Muguk (Korean Radish Soup)
ingredients
- 8 cups water/vegetable broth
- 12 ounces Korean radish (Mu)
- 2 scallions
- 6 oz beef brisket, chuck, or loin
- 2 tsp minced garlic
- 1 tsp sesame oil
- 2 sp soy sauce
- salt and pepper for flavoring
steps
- Cut the beef into thin bite-size pieces. Marinate with 1 sp of soy sauce, 1 tsp of
garlic, a pinch of pepper, and 1 tsp of sesame oil. Set aside.

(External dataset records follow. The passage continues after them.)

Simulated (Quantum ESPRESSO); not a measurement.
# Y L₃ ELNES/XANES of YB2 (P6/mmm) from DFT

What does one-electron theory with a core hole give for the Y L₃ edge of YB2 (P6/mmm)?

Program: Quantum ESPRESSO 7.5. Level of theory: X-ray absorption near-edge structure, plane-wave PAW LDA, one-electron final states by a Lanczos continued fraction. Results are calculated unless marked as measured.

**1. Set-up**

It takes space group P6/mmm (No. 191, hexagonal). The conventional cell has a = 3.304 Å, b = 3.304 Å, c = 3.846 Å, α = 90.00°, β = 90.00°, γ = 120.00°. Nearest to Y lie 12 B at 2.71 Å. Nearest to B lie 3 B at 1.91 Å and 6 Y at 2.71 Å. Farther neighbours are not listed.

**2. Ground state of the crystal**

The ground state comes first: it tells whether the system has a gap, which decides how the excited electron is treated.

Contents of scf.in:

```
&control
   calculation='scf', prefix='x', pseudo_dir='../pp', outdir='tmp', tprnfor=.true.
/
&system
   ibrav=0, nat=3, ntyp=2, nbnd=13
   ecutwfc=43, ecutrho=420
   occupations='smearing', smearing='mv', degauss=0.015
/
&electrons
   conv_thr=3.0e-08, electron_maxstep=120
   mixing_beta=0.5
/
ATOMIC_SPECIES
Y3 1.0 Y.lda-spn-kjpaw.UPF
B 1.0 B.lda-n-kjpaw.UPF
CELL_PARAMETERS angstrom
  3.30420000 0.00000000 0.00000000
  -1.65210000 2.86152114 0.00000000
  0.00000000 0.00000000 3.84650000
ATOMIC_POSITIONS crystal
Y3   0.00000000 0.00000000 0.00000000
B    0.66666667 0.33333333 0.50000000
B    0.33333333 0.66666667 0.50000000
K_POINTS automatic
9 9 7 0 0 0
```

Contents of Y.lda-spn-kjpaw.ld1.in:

- Cut the radish into bite-size pieces (1 to 1 1/2” square, about 1/4” thick). Cut the
scallions into 1 to 1-1/2” pieces.
- In a medium pot, sauté the beef until all the pieces turn brown. Pour in 8 cups of
water and bring it to a boil. Skim off the foam. Reduce the heat to medium-high and
continue to boil, covered, for 10 minutes.
- Add the radish pieces and boil, covered, until the radish turns translucent and soft,
10-15 minutes. Stir in the remaining tsp of the garlic, scallions, and the remaining
sp of the soy sauce. Taste for salt and pepper. Boil for an additional 5 min.